However, in India, it was only in 2016 that any legislation regarding direct selling companies came into being. Prior to this, any legal actions arising against MLM companies were based only on Prize Chits and Money Circulation Schemes (Banning) Act of 1978. This Act banned schemes for making quick and easy money "applicable to the enrollment of members into the scheme". This, however, was unsatisfactory to be made applicable to direct selling companies.

[Suggested Read: Right to Legal Aid and Access To Justice]

This confusion was solved by the release of Model Direct Selling Guidelines, 2016 by the Ministry of Food Affairs.

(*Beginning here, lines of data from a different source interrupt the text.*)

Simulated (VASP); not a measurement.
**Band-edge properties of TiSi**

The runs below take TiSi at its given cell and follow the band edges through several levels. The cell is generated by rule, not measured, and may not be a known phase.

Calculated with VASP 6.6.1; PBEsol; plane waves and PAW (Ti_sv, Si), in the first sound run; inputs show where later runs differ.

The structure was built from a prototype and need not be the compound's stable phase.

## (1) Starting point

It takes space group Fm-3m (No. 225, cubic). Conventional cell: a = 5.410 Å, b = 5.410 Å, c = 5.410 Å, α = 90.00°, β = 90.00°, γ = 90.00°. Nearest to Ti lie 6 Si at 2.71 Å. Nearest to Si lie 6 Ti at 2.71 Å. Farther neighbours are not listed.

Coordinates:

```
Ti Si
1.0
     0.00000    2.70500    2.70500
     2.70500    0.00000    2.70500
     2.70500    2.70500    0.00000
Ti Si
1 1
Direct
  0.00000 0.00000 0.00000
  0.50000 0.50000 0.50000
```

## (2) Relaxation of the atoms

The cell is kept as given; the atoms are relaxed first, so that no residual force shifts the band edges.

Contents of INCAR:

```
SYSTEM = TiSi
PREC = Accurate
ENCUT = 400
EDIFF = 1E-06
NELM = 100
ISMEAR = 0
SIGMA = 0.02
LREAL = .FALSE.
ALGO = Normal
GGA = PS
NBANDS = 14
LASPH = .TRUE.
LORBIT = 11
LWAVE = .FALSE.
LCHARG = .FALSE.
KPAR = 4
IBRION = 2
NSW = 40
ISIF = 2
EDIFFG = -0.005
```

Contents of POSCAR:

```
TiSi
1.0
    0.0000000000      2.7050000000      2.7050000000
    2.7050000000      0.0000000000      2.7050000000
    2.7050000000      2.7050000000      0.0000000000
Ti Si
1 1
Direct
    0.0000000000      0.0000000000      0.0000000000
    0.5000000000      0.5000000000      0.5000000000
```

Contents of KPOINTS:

Must be a legal entity under the law, create contract and establish grievance redressal mechanism

Any MLM company in India must structure its business according to the 2016 guidelines and some of the requirements are given below:

  • The MLM company must be registered under the Companies Act, 2013, must have acquired necessary licenses, must comply with statutory formalities like income tax etc.
  • An undertaking must be submitted to the Department of Consumer Affairs within 90 days of the release of guidelines. Furthermore, a declaration of compliance must be submitted.
  • The direct sellers cannot be forced to buy more products than they can sell or pay any monthly subscription and neither can they earn a commission for recruitment of new sellers. Their remuneration can only be extracted from the sale of products.
  • There must exist a written contract between the company and the participant which must lay down the main terms including the repurchase policy, warranty policy, cooling off period etc. Also, the method of calculating remuneration should be explained properly.
  • A grievance redressal mechanism for the customers must be established by the company details of which must be provided to the consumer by the direct seller. The company is liable for all grievances arising out of the sale of products or services.
  • The state governments are also under orders to establish mechanisms to regulate and overview the functioning of these direct selling entities.
  • It is mandated for the company to provide their potential direct sellers with accurate and honest information about all aspects of direct selling including realistic remuneration, opportunities, rights and responsibilities.
  • The direct sellers cannot use unfair trade practices, claim unverifiable facts about the product or compel other direct sellers to buy an unreasonable amount of goods.
  • The company must maintain a record of business deals, products, prices, the direct sellers employed etc.